The post-mortem of the third tiger was not possible as it was completely decomposed, the principal scientist said, adding that research is being conducted on it.
The post-mortem examination of the fourth tiger was conducted by Dr Dayashankar in Lakhimpur Kheri. He had sent the tissues for test here, and they are being examined, Pawde said.
Earlier on Friday, Uttar Pradesh Chief Minister Yogi Adityanath expressed serious concern over the deaths of tigers in the tiger reserve and ordered a probe.
Four tigers have died since April 21 due to different reasons as stated by Dudhwa authorities. Taking cognisance of the casualties, Adityanath had directed the state forest minister, additional chief secretary, forest and other senior forest officials to visit Dudhwa National Park and carry out a thorough probe.

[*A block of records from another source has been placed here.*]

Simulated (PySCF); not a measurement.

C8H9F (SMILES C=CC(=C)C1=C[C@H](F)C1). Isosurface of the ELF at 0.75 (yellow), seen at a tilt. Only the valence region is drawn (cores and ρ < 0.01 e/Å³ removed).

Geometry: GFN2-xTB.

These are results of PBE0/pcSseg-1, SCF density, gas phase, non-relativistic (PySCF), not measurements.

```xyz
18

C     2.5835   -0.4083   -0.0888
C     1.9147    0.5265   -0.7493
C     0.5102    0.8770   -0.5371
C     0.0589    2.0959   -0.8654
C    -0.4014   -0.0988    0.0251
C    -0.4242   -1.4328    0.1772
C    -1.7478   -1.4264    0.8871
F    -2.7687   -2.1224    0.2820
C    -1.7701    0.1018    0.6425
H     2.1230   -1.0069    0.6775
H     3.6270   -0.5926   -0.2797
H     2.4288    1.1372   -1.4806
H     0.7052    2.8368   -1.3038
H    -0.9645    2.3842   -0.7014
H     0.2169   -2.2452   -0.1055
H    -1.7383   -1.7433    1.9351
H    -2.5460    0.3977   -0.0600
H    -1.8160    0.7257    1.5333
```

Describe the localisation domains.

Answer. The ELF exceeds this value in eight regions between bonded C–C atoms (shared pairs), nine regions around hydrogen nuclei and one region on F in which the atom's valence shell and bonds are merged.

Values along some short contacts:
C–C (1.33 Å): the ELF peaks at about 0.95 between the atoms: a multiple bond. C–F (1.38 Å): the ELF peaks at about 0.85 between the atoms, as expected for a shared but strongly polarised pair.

Adityanath has also sought a detailed report of the reasons behind the big cats' recent deaths, the official said.
On April 21, a two-year-old male tiger was found dead in the Dudhwa buffer zone. Officials said the young tiger might have eaten up some sharp bone leading to internal injuries causing stomach rupture, resulting in its death.
On May 31, a four-year-old male tiger died in the north Nighasan range of the Dudhwa buffer zone. Officials said its death was caused by a puncture wound in its trachea due to infighting.
On June 3, a two-year-old tigress died in a village in the Dudhwa buffer zone right under the eyes of forest officials and villagers. The tigress was reported to have its canines and paws damaged.
On Friday, the carcass of a six to seven-year-old male tiger was recovered from a pond in the Mailani range of Kishanpur sanctuary.